Could Earth’s Population Peak in 2050?
For the past two decades, demographers have generally agreed that global population growth will continue to inch steadily higher in the coming century, raising concerns about everything from pollution to housing to the world’s water supply.
But a new study out of Spain suggests those estimates may be way off-we’re talking several billion people off-and that the earth’s population could instead peak as soon as 2050. Applying a mathematical model to global population trends, these researchers believe that there will be fewer people living on earth in 2100 than there are today.
In 2011, the United Nations population division predicted a global population of 10.1 billion by 2100, an increase of nearly 50 percent from the earth’s current population of 7 billion. In the U.N. models, only the low-fertility curve showed the possibility for population decline in the 21st century.
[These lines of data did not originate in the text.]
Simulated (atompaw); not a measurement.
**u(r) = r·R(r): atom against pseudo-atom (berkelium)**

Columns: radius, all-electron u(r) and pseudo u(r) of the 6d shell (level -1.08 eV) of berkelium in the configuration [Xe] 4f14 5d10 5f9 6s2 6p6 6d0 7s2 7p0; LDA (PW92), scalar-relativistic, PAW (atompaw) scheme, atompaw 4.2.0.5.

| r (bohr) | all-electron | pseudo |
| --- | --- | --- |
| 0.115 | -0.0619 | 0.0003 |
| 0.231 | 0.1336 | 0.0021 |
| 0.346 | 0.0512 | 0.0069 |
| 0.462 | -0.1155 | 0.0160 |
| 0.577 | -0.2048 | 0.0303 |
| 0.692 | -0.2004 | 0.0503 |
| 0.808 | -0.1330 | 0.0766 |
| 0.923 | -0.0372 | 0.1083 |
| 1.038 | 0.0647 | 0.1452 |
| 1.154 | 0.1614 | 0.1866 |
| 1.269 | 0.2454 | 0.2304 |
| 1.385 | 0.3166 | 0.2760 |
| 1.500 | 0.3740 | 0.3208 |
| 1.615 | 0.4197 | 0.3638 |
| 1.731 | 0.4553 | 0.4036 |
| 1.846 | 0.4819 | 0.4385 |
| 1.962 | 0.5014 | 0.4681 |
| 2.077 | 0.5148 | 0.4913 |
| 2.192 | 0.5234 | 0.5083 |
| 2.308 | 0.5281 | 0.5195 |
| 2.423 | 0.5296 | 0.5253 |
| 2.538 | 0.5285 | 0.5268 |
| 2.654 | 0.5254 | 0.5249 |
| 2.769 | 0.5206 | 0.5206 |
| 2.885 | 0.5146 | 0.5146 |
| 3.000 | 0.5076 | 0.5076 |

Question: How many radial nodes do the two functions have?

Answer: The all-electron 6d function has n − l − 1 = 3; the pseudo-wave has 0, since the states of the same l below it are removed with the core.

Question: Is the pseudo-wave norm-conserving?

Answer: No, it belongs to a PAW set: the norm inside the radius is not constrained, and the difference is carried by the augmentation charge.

But scientists at the Autonomous University of Madrid and CEU-San Pablo University say their estimates, developed by using techniques from high-level physics to analyze UN population data between 1950 and the present, match that low-fertility curve. That path, indicated with boxes in the graph below, shows global population peaking in 2050 slightly above eight billion, and then falling back to 6.2 billion by the end of the century, the same as the total world population back in 2000.
This sort of decline in global population would obviously dramatically affect the future of the world’s food supply, its water use, global carbon footprint, urbanization, and nearly every other aspect of life on earth.